Smarter Balance Changes Testing


A student works on a Smarter Balance test question.

Shea Danforth, Staff Writer

Instead of the familiar Standardized Testing and Reporting (STAR) test, students will experience the new Smarter Balanced assessment this spring.

According to vice principle Sharon Bartlett, the test will be composed of two parts: Math and ELA (English Language Arts). Bartlett said that only one grade will be taking this field test, or a practice test. Juniors are the most likely ones to take the test.

A unique aspect about the Smarter Balanced test is that it will require computers. According to math teacher Ken Ingersoll, taking the test on a computer is more challenging.  “Taking the test on computers brings up an issue. Some students struggle taking tests on computers because you can’t write on or annotate the diagram,” he explained.

Ingersoll’s Geometry students took a preliminary version of the Smarter Balanced test this fall. According to Ingersoll, students did not achieve high scores. “Some students were walking out of my classroom in tears,” he said. “It’s a whole different type of test, and students will have to adjust their studying habits in order to do well on it.”

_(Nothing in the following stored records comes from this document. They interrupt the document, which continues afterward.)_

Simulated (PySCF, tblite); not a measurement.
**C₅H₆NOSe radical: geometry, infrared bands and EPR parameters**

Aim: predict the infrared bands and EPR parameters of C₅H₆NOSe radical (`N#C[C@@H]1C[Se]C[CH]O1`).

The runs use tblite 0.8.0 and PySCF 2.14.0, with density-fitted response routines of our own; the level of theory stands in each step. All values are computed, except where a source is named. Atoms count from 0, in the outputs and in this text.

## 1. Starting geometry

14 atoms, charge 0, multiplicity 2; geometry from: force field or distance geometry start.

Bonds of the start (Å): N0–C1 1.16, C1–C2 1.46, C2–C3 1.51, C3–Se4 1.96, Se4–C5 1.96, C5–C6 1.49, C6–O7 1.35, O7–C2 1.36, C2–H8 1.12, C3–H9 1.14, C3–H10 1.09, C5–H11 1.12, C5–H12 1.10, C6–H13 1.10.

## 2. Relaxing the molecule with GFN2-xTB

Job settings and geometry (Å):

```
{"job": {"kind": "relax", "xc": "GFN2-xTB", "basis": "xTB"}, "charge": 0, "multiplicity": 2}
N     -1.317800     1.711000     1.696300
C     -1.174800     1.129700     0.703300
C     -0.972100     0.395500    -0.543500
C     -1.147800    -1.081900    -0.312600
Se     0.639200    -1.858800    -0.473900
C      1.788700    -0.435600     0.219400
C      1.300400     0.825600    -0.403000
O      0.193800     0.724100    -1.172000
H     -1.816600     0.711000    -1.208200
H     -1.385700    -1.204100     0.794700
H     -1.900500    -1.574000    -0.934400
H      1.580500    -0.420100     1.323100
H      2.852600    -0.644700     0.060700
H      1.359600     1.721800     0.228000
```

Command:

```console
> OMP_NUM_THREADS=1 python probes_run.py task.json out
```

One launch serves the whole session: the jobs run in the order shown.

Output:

Ingersoll also said that teachers will have a problem adjusting since the curriculum that they are currently using is not founded on the Smarter Balanced standards.

The style of Smarter Balanced learning may be different from what most students are accustomed. Bartlett said, “It’s not a whole different critter, it’s just asking us to work on our skills that we’ve learned from all of our classes rather than focusing it on just one. It focuses on the bigger picture. In other words, you’ll always be doing critical thinking.” Ingersoll also said, “Instead of just solving the math problem, the students are going to have to write about how they solved it.”

Looking into the future, Bartlett thinks this new style of testing is for the best. She said, “Education is about preparing students for their future, and not the past. The whole world is changing so fast, and we have to get used to things everyday.”

Bartlett believes that this new style of testing is preparing students for the future, focusing more on contemporary standards than traditional ones.

Ingersoll said, “It’s funny because it’s not as polarizing as it may seem. I’m not against it, but the problem is that we are preparing for a test that we don’t even know what it looks like. We also won’t know how well our students will do [since the scores will not be recorded]. All of these factors make it very difficult to prepare for.”

Junior Sam Larson said, “It will be a massive change from STAR testing, but it’s probably for the better.”